13
Sep
Weighing Pesticide Use in Biofuel Production
(Beyond Pesticides, September 13, 2007) As the debate rages on the impacts of growing plants, including food crops, for biofuel, the environmental impacts of growing practices and energy costs are consistently raised with concern. University of Minnesota scientists, in releasing a report, “Environmental, economic, and energetic costs and benefits of biodiesel and ethanol biofuels,” in the July 15 2007 online Proceedings of the National Academy of Sciences, say that an analysis of the “full life cycles of soybean biodiesel and corn grain ethanol shows that biodiesel has much less of an impact on the environment” and causes less pesticide pollution in its production.
It can be argued that if crops are to be grown for fuel, they should only be grown organically to reduce energy consumption and sequester atmospheric carbon at the highest possible rates (see “The Organic Farming Response to Climate Change“). A September 9, 2007 New York Times article, “Mali’s Farmers Discover A Weed’s Potential Power,” cites a plant found in Mali, called jatropha, that grows under the harshest soil and weather conditions without any pesticides and little fertilization and is an ideal source for biofuel. The author of the Times piece describes the plant with “poisonous black seeds dropping from the seemingly worthless weed that had grown around” family farms for decades. Of course, the plant has never been worthless, as the author herself notes that it has been used by farmers as a fence, with repellent characteristics for grazing animals because of its smell and taste, and as a guard against erosion.
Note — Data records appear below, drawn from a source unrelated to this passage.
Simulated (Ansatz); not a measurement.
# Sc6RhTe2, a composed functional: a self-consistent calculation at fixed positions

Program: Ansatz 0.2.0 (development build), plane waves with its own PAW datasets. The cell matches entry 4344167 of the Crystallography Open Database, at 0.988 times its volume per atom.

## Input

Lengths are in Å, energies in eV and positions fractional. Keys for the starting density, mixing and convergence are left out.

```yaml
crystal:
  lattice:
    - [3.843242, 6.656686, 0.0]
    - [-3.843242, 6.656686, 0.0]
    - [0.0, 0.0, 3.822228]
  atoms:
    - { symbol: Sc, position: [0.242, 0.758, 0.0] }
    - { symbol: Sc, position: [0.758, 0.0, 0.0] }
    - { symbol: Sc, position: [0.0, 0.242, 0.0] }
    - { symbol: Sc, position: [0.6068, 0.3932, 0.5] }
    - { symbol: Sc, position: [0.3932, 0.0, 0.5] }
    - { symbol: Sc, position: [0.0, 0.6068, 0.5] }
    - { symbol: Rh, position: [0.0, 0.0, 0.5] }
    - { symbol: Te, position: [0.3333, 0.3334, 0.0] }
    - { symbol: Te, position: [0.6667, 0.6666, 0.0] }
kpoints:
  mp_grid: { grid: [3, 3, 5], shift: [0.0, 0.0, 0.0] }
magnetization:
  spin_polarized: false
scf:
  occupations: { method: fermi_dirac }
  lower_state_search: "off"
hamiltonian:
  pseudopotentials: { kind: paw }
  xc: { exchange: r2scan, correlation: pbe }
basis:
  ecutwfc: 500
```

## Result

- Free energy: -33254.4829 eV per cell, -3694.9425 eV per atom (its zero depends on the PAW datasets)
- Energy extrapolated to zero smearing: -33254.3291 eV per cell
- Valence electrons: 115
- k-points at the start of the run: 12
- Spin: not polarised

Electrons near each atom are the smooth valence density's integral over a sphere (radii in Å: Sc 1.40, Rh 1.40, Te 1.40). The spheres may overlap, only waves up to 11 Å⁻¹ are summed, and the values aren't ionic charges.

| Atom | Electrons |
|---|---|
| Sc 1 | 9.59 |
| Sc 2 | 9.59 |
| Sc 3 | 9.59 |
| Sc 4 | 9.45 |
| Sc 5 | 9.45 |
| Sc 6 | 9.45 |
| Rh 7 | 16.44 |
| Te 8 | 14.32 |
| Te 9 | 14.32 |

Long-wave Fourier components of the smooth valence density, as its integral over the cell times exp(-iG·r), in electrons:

Jatropha can be incorporated into agricultural production and subsistence farming. However, critics are concerned about the social effects of converting land used to produce food to biofuel plants and the environmental impacts of biofuel plantations encroaching on sensitive land areas. It comes as no surprise that big oil companies are already investing in jatropha production. A sobering critique, issued by the United Nations in May 2007 by Alexander Muller, Assistant Director-General for the Sustainable Development Department of the Food and Agricultural Organization (FAO), finds that, “[B]iofuel programmes could result in concentration of ownership that could drive the world’s poorest farmers off their land and into deeper poverty.” The UN report, Sustainable energy: A framework for decision-makers, weighs the positives and negatives and sets a framework for establishing a worldwide code of conduct.